They’re not pointless; they’re just not the first thing to optimize.
It’s like worrying about cache locality when you have an inherently O(n^2) algorithm and could have a O(n log n) or O(n) one. Fix the biggest problem first.
Once your data layout is good and your cpu isn’t taking a 200 cycle lunch break to chase pointers, then you worry about cycle count and keeping the execution units fed.
That’s when integer tricks can matter. Depending on the micro arch, you may have twice as many execution units that can take integer instructions. And those instructions (outside of division) tend to have lower latency and higher throughput.
And if you’re doing SIMD, your integer SIMD instructions can be 2 or 4x higher throughput than float32 if you can use int16 / int8 data.
So it can very much matter. It’s just usually not the lowest hanging fruit.
Your float instructions can also be 2x the throughput if you use f16. With no need to go for specific divisors.

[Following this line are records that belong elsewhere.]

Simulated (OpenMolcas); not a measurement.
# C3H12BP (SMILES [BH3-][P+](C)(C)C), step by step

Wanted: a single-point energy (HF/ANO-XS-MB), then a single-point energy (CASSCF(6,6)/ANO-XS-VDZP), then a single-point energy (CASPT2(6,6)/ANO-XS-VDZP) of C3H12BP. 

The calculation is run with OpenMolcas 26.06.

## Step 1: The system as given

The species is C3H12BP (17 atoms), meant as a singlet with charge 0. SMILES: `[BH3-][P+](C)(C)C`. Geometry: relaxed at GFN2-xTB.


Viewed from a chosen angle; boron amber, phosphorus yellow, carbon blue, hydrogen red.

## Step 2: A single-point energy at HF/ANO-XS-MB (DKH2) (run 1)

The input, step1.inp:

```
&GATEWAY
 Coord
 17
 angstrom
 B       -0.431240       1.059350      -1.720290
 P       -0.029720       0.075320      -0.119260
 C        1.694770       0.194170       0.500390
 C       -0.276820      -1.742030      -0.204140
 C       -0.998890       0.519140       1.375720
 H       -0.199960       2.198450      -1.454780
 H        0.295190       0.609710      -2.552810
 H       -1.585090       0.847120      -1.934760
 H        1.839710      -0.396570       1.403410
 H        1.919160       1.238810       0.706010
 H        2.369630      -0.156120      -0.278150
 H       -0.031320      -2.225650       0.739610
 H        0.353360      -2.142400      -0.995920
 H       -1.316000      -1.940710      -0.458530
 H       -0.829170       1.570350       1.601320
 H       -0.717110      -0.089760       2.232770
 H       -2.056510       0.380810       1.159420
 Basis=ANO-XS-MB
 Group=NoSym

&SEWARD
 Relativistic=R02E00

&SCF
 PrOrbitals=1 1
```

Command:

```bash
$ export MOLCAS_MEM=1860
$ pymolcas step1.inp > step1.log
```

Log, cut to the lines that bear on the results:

For values that even can pack into 8 bits, you rarely have a way to process enough at once to actually get more throughput than with wider numbers.
I'm sure there's a program where it very much matters, but my bet is on it not even mildly mattering, and there basically always being a hundred more useful optimizations to work on.
For integers the situation is better but even there, it hugely depends on your compiler and how much it cheats. You can't replace trig with intrinsics in the general case (sets errno for example), inlining is at best an adequate heuristic which completely fails to take account what the hot path is unless you use PGO and keep it up to date.
I've managed to improve a game's worst case performance better by like 50% just by shrinking a method's codesize from 3000 bytes to 1500. Barely even touched the hot path there, keep in mind. Mostly due to icache usage.
The takeaway from this shouldn't be that "computers are fast and compilers are clever, no point optimising" but more that "you can afford not to optimise in many cases, computers are fast."
Fortunately, D compilers gdc and ldc take advantage of the gcc and llvm optimizers to stay even with everyone else.
My point wasn't "don't optimize" it was "don't optimize the wrong thing".
Trying to replace a division with a bit shift is an example of worrying about the wrong thing, especially since that's a simple optimization the compiler can pick up on.
But as you said, it can be very worth it to optimize around things like the icache. Shrinking and aligning a hot loop can ensure your code isn't spending a bunch of time loading instructions. Cache behavior, in general, is probably the most important thing you can optimize. It's also the thing that can often make it hard to know if you actually optimized something. Changing the size of code can change cache behavior, which might give you the mistaken impression that the code change was what made things faster when in reality it was simply an effect of the code shifting.
A good example of this is using std::vector<bool> vs. std::vector<uint8_t> in the debug build vs release build.
vector<bool> is much slower to access (it's a dynamic bitset). If you have a hot part of the code that frequently touches a vector<bool>, you'll see a multiple X slowdown in the debug build.
However, in the release build, there is no performance difference between the two (for me at least, I'm making a fairly complicated game). The cache misses bury it.
I've used both in my pathing code and tested each in debug/release.
Even if the std:: implementation was as fast as possible, you're still adding bit manipulation on top of accessing the element, so it will be slower no matter what you do.